The loss of the Soviets’ East European buffer has left them feeling vulnerable and has reinforced old fears of an aggressive Germany. Gorbachev can’t afford to look soft on the issue. His only bargaining chip: the 380,000 Soviet troops on German soil. What is the price for removing them? Bush signaled Gorbachev that while the West won’t budge on German membership in NATO, it is ready to accommodate Soviet security concerns. Some options:
NATO radically changes into a more political alliance. This would mean altering both structure and doctrine–including the possible abandonment of “flexible response”–NATO’s option to go nuclear if Germany were threatened by East-bloc conventional forces. This would include NATO’s agreeing to immediate talks aimed at removing all short-range nuclear weapons from German soil. American sources say Gorbachev is looking for a formal NATO commitment something more than verbal assurances that NATO is changing.
A still-undefined Soviet observer status in NATO. “That would be a powerful symbol that NATO is no longer an anti-Soviet organization,” said Soviet analyst Andrei Kortunov.
West German Foreign Minister Hans-Dietrich Genscher’s plan, in which no NATO troops would move into what is now East Germany, and Soviet troops would remain for two or three years-paid for by a united Germany.
An expanded role for CSCE, including a risk-reduction center, perhaps in Berlin, and a conflict resolution forum. This would provide the Soviet Union a permanent toehold in Europe without troops. “There are all kinds of creative ideas out there for changing NATO and the security face of Europe,” said a U.S. official. “But we have to get the Soviets to engage.”
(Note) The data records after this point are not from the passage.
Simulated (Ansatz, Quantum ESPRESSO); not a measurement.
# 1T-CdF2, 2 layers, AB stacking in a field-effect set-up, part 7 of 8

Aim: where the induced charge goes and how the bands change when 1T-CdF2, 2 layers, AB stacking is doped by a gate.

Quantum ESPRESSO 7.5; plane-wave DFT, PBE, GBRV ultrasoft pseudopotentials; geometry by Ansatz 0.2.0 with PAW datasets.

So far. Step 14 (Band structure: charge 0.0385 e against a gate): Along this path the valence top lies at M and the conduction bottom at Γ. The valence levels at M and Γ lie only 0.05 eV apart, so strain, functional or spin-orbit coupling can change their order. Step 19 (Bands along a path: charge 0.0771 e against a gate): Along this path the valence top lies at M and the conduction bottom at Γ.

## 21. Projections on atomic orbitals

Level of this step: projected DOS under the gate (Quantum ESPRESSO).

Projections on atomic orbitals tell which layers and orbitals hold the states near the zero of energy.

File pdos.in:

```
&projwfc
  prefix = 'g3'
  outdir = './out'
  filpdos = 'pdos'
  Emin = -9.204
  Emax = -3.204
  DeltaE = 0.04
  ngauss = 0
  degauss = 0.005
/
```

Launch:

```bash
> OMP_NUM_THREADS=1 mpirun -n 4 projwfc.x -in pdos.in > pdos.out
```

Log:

Time is short. The two Germanys adopt one currency on July 2. By early fall, East Germany is expected to reinstate the historic five East German Lander, or separate states. By early December, freely elected state parliaments could quickly vote to join West Germany. All-German elections could soon follow. Political union–save for Berlin–would be complete, but Germany would not be a fully sovereign state. Most of all, it would lack Soviet blessing. “What’s wrong with this picture . . . is that the baby would be born without a birth certificate,” says Helmut Sonnenfeldt of the Brookings Institution. Like any illegitimate birth, it may set the families once more at odds.